Sky's the limit for queen of Xhosa music

Luvuyo Kakaza

Even under the best circumstances the chances of becoming an international music star in rural Transkei are slim. But for a woman to launch a musical career from the poverty- stricken village of Mqekezweni, the odds against success are astronomical.

Madosini Manquina (60) has taken on those odds and beaten them.

After years of exploitation by local and foreign production companies, it is only recently that she has built local and international audiences with her indigenous Xhosa songs.

With her new album, Power to the Women, recorded in Johannesburg and released by MELT 2000, Manquina toured Europe a few months ago with the Cape Town-based Amapondo marimba group.

Although illiterate, the grey-haired Manquina conducted music workshops and instrument-making sessions in Xhosa with the help of a translator.

The money she made from the tour has helped her to better her life. She has built herself a bigger house and bought livestock.

“This was my way of investing my money. At least my son will remain a rich man when I go down the grave,” she says.

“I’m still a rural woman. I only got into commercial music because it was a way of maintaining our heritage.”

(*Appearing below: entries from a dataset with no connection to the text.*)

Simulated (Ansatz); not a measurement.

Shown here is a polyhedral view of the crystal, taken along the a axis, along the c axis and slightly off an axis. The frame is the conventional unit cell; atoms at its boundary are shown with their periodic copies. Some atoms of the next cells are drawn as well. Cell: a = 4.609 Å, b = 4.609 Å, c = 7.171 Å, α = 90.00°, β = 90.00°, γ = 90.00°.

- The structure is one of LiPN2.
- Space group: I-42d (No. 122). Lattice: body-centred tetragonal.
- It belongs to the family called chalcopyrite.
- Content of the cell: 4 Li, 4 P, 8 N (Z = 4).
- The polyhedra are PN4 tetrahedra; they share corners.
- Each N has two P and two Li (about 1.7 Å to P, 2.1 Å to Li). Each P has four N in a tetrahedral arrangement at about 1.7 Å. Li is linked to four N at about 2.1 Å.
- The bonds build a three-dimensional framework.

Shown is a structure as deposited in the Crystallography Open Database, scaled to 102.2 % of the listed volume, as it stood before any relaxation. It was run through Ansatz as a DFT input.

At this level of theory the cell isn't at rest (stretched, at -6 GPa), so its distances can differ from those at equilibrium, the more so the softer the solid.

Taught by her mother to play the umrhubhe (mouthbow), uhadi (mouth harp) and isitolotolo (Jew’s harp), Manquina never played and sang for money.

In the rural Transkei traditional Xhosa songs were simply a way of life.

“Umrhubhe was played by young girls when they travelled long distances and during women’s initiation. Uhadi was played for leisure after supper. And isitolotolo played the lullaby songs that soothe crying babies and tired people, to induce them to sleep,” says Manquina.

Her extraordinary music is unique, not just in its scope, but also in the variety and depth of the emotions she evokes.

Since she is also a legendary storyteller, she expresses feelings and thoughts of ancient life.

Now, known as the undisputed “queen of Xhosa music” in her village, Manquina has made her name abroad and she says it is likely that she will go back for more shows.

However, she speaks bitterly about the years of exploitation in the 1970s when foreign film-makers invaded the peaceful village of Mqekezweni to shoot the film Xhosa Macbeth, which starred local actors, including musician Victor Ntoni.

Manquina’s music was used in the film and she was paid R8 for eight songs.

“White people took advantage of me because I did not speak English.”

Radio Xhosa used her music for 15 years in their short stories without any acknowledgement.

“It is only now that they mention my name when they play it on the airwaves.”

Discovered by Dizu Plaatjies of Amapondo, Manquina is also planning to claim, through the South Africa Music Rights Organisation, royalties that haven’t been paid.

Meanwhile, she relaxes in Mqekezweni, making more music and milking her cows.